How do artists get paid?

Maggie from Magpie Goose and Kalumburu artist Karen Alberts going through licensing agreement 

Magpie Goose works with artists and art centres to feature designs through a variety of ways, and as such the way in which artist gets paid differs accordingly:

Purchasing fabric from an Art Centre

Magpie Goose sources some fabric direct from Aboriginal art centres. Some art centres print in community; some outsource the printing to Publisher Textiles in Sydney. In both cases the art centres manage the payments to artists, screenprinters, and other staff. There is no industry standard of how much an artist gets paid for textile production, and each art centre pays artists differently. Some pay a set price per metre printed, while some pay a percentage of the sale of the fabric per metre.
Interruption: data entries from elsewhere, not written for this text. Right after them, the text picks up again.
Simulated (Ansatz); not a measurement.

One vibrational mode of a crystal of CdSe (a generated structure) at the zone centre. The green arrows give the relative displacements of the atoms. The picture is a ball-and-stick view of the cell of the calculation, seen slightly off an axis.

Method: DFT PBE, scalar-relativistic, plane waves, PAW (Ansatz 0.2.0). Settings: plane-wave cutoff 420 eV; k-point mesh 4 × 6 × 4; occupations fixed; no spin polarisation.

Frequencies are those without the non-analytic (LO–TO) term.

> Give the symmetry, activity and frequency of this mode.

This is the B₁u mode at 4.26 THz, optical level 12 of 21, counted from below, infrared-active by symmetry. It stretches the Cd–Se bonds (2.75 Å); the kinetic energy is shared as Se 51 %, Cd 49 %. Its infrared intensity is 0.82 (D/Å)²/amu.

Working with independent artists

Magpie Goose also works with artists that do not have art centres in their community, or who do not have the support of an art centre (e.g. this could be a partnership with a solo artist, a women's centre or a youth organisation). Because there is no industry standard for how much an artist should get paid when their design is screen printed onto fabric, we spoke with a range of art centres and industry experts to inform our understanding, and establish a price that we believe is fair. Our price per metre takes into account the fact that we will print a significant amount of metres (at least 150m of any one design, and often up to 300 or 400m). 

We pay artists an initial license fee upon signing the contract; and then a set price per metre of fabric printed. This is all presented to the artist in a contract that has been provided to us by Arts Law. This 'Living In The Black' contract has been created specifically for people / organisations wanting to license artwork for screenprinting onto fabric, and this contract can be viewed and purchased online. We also encourage artists to seek independent advice before signing the licensing agreement.  

As we run more textile design workshops with independent artists and community organisations, we plan to work with VisCopy/Copyright Agency, an independent not-for-profit organisation that represents Australian artists in licensing negotiations. Where appropriate, we will assist artists that we work with to become members of Copyright Agency, and all commercial arrangements and payments will go through them.

Licensing designs from an Art Centre

Magpie Goose also licences designs from art centres who do not have screen printing capacity for large print runs. These designs might already exist (but require some modification / digitalisation for large screens), or might be created through a Magpie Goose workshop at the art centre. In this case Magpie Goose will pay the artist the upfront fee, and the set price per metre, but might also pay the Art Centre a set price per metre printed to cover the costs of previously running a workshop to come up with the designs. Or Magpie Goose will pay a total fee to the art centre, and the art centre will determine the payment to the artist. Where Magpie Goose has incurred the costs of the workshop and creating the print ready files the art centre or host organisation will not receive an additional fee. 

In some cases where there is an organisation that will create significant social impact, or an emerging art centre that requires additional support, Magpie Goose may decide to contribute an extra set price per metre printed. This is decided on a case by case basis, and presented to the art centre / community organisation before both parties commit to the partnership. 

Working towards an industry standard 

We think an industry standard for licensing a design to print onto fabric would be helpful so that there is a shared understanding across the sector. We support the development of a fair and transparent industry standard.